Recently, a project I'm involved in made use of a linear perceptron for multiple (21 predictor) regression. It used stochastic GD. How is this different from OLS linear regression?
-
The `Perceptron` class you link to is for a classifier (binary output) rather than a regressor (continuous output). Is that the actual code you used? If so, that's the difference. :) – Danica Mar 30 '15 at 03:03
-
@Dougal, it still counts among the GLMs though: http://scikit-learn.org/stable/supervised_learning.html#supervised-learning – Simon Kuang Mar 30 '15 at 03:30
-
@Dougal: suppose you had a (G)LM that you optimized to L2 using [`SGDRegressor`](http://goo.gl/QmI6bM); would this be equivalent to linear regression? – Simon Kuang Mar 30 '15 at 03:34
-
Yes, some GLMs are classifiers. If you used `SGDRegressor(loss='squared_loss', penalty='none')`, that is OLS. – Danica Mar 30 '15 at 03:57
1 Answers
scikit-learn's Perceptron
class (equivalent to SGDClassifier(loss="perceptron", penalty=None, learning_rate="constant", eta0=1)
) uses the following objective function:
$$\frac{1}{N} \sum_{i=1}^N \max(0, - y_i w^T x_i).$$
In this case, $y_i \in \{-1, 1\}$. If $w^T x_i$ has the right sign, it doesn't incur any loss; otherwise, it gives linear loss. The perceptron in particular uses a fixed learning rate which can lead to some optimization weirdness as well.
Least squares regression, by contrast, uses
$$\frac{1}{N} \sum_{i=1}^N (y_i - w^T x_i)^2.$$
Here $y_i$ can be any real; you can give it classification targets in $\{-1, 1\}$ if you want, but it's not going to give you a very good model.

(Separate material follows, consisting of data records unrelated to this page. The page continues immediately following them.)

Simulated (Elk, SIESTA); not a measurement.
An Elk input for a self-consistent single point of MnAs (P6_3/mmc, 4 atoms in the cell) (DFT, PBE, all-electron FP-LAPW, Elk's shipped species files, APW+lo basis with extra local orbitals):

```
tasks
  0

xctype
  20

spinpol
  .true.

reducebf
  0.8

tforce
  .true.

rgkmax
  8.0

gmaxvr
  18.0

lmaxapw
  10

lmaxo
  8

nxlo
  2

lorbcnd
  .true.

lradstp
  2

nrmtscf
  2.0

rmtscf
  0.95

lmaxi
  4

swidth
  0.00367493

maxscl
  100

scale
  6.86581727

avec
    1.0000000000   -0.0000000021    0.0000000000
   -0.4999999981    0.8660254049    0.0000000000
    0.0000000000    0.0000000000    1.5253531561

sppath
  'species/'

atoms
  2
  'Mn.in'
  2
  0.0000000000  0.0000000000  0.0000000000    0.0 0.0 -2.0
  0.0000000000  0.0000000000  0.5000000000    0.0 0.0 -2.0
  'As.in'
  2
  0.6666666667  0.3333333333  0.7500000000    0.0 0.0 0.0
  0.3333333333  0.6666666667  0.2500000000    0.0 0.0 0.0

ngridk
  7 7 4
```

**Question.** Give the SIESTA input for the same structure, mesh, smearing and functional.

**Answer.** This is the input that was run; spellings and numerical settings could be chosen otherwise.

You can optimize this with SGDRegressor(loss="squared_loss", penalty=None)
if you'd like.
The two define fundamentally different models: the perceptron predicts a binary class label with $\mathrm{sign}(w^T x_i)$, whereas linear regression predicts a real value with $w^T x_i$. This answer talks some about why trying to solve a classification problem with a regression algorithm can be problematic.